Trump’s 2024 moon goal in jeopardy, acting NASA chief says

It has been widely anticipated that the 2024 goal, which was four years earlier than originally planned, would be impossible to meet given that a new rocket, capsule, lunar lander, and other components still need to be developed and fully tested.

But Jurczyk’s comments Tuesday mark the first public acknowledgment by the space agency that the aggressive timeline, announced by former Vice President Mike Pence in 2019, is in jeopardy.

A major obstacle is simply funding for a project that is estimated to ultimately cost $30 billion.

Congress appropriated more than $23 billion for NASA in the fiscal 2021 omnibus spending bill. That included about $850 million to begin buying a lunar lander, far short of the $3.3 billion NASA requested.

The NASA inspector general also issued a report in November that ranked landing astronauts on the moon by 2024 the top challenge facing the agency. And another IG report also released that month found that the Gateway, a small habitat orbiting the moon designed to facilitate lunar missions, is unlikely to be ready by 2024.

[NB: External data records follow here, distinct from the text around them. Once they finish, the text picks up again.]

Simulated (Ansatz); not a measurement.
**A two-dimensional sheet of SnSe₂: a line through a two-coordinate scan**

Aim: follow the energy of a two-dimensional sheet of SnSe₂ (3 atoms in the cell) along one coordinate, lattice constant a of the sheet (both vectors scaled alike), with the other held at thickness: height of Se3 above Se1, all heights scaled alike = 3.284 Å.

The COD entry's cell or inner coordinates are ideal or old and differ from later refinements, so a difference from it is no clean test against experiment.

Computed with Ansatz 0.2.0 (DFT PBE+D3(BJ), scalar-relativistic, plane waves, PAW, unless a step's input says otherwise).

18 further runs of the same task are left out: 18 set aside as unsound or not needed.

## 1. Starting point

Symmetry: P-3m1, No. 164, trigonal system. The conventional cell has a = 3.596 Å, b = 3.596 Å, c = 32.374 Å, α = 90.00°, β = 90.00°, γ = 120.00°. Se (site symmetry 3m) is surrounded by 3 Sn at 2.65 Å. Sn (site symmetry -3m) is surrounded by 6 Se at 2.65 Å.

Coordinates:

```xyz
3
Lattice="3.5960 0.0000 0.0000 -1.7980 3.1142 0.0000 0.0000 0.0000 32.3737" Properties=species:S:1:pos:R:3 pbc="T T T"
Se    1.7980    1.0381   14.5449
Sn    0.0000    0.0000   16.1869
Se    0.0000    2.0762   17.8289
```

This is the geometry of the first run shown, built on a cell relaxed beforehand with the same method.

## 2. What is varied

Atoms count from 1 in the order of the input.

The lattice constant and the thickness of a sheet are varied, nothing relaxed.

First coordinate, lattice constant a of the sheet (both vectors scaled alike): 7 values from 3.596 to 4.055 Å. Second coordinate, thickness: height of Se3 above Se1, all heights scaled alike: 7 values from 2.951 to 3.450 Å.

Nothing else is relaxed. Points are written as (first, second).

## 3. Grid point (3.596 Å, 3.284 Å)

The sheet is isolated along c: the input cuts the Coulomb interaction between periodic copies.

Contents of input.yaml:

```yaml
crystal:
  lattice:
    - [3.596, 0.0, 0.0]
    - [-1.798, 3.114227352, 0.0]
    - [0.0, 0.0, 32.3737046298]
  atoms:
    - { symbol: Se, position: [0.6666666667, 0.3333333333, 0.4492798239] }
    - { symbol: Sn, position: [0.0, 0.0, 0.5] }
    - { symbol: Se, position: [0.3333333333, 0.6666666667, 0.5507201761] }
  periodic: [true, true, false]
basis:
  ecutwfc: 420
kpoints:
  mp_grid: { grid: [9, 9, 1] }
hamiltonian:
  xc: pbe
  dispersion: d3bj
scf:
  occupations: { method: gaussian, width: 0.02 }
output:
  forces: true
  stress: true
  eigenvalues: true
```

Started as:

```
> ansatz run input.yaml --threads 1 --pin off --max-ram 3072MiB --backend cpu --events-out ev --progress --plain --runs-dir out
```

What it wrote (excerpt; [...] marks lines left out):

Jurczyk, who worked at NASA for three decades before being tapped to run the agency until President Joe Biden nominates a permanent administrator, said the agency is now awaiting feedback from the White House Office of Management and Budget on NASA’s fiscal 2022 budget proposal, which was crafted under the Trump administration.

That will provide an early indication of the new administration’s intentions for the space agency and help determine if the moon goal is even still possible.

NASA officials are also reviewing the proposals from space companies to build a landing system to bring humans to the lunar surface.

Jurczyk said NASA can then assess what funding level it would need to stick to the 2024 deadline or, if that is too ambitious, the earliest it could safely send astronauts to the moon.

Under the current plan, Artemis I, without a crew, is expected to launch in 2021, followed by Artemis II, which would fly astronauts past the moon in 2023. Artemis III, currently set for 2024, would land a crew on the moon.

The Trump administration sought to make the deadline a reality, despite many in the space community saying it was technically not possible and criticism from Democrats that it was a political ploy timed with the end of second Trump term if he was reelected.

As recently as a December, former NASA chief Jim Bridenstine was unwilling to back down from the 2024 deadline goal. But he also acknowledged that without proper funding the Artemis program would have to “go back to the drawing board.”